PLOTLINE
For many thousands of years the Suthekh had waited...trapped in the heart of an Egyptian Pyramid. Now at last the time had come - the moment of release, when all the force of his pent-up evil and malice would be unleashed upon the world.
The TARDIS lands on the site of Unit headquarters in the year 1911, and the Doctor and Sarah emerge to fight a terrifying and deadly battle...against Egyptian Mummies, half possessed humans - and the overwhelming evil power of Sutekh!
COMMENT
There is little criticise and much to praise for the 1976 true classic, THE PYRAMIDS OF MARS . Perfect television.
And it is very much the same for BBC AUDIO's 2008 re-imagineering of the Robert Holmes scripted story & Terrance Dicks penned novel. In this CD release, notwithstanding its 32 year pedigree, it seems like a new & fresh production.
With this unabridged recording, fans are treated to not only the fleshing-out (if yet a little embalmed) of the background to Sutekh's imprisonment but of the lives of fleeting incidental characters. Indeed, the Prologue itself is as gripping as a limpet perpetually assailed by the power of the sea.
The gentile yet all-assuming narration by the legendary Tom Baker will come to not surprise to aficionados of the excellent unabridged DOCTOR WHO releases from BBC AUIDO.
Baker's repertoire of "stock voices" is stunning creative; from Tom's own creation of the garrulous Fourth Doctor to the North African Ibrahim Namin, to the prepossessing Edwardian Laurence Scarman to the unofficial "game-keeper" Ernie Clements. With this ensemble, Baker eclipses both spoken word stalwarts Stephen Fry and Martin Jarvis as the most reassuring audio talents that the UK has to offer (supported by the incredibly atmospheric music score and chilling special effects by Meon Productions).

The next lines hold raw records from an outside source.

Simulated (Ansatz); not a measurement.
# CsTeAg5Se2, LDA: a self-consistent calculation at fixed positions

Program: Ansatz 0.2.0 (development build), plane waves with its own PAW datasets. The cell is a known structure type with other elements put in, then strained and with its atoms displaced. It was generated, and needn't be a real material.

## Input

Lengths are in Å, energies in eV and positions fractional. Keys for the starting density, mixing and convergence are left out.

The story, of course, is apocryphal and affectionately known as - using the FRIENDS sitcom notation format - "The one with the mummies". The recently released DVD has not only endeared a new set of fans to the story in addition to reaffirming to "older" fans that it DOCTOR WHO sometimes (even when compared to Russell T Davies' NEW SERIES) does not get any better. However, with the novelisation reading, THE PYRAMIDS OF MARS pars down the visual incongruities of 1970's TV drama production to deliver a new classic. The Egyptian archaeological dig is no longer "stock footage" from the BBC Telecine library and is now, with thanks to the listener' imagination, a breath-taking endless visual of shimmering sand, discordant bad-tempered spitting dromedaries and "High Tea" at 4 o'clock. And the visceral damnation of the consumed Earth no longer a 20 second visual effect but a truly heart-wrenching sickening vision of Sutekh's wrath.
Undoubtedly, DOCTOR WHO AND THE PYRAMIDS OF MARS is timeless and for all DOCTOR WHO fans it should be their first "Desert Island CD" of choice.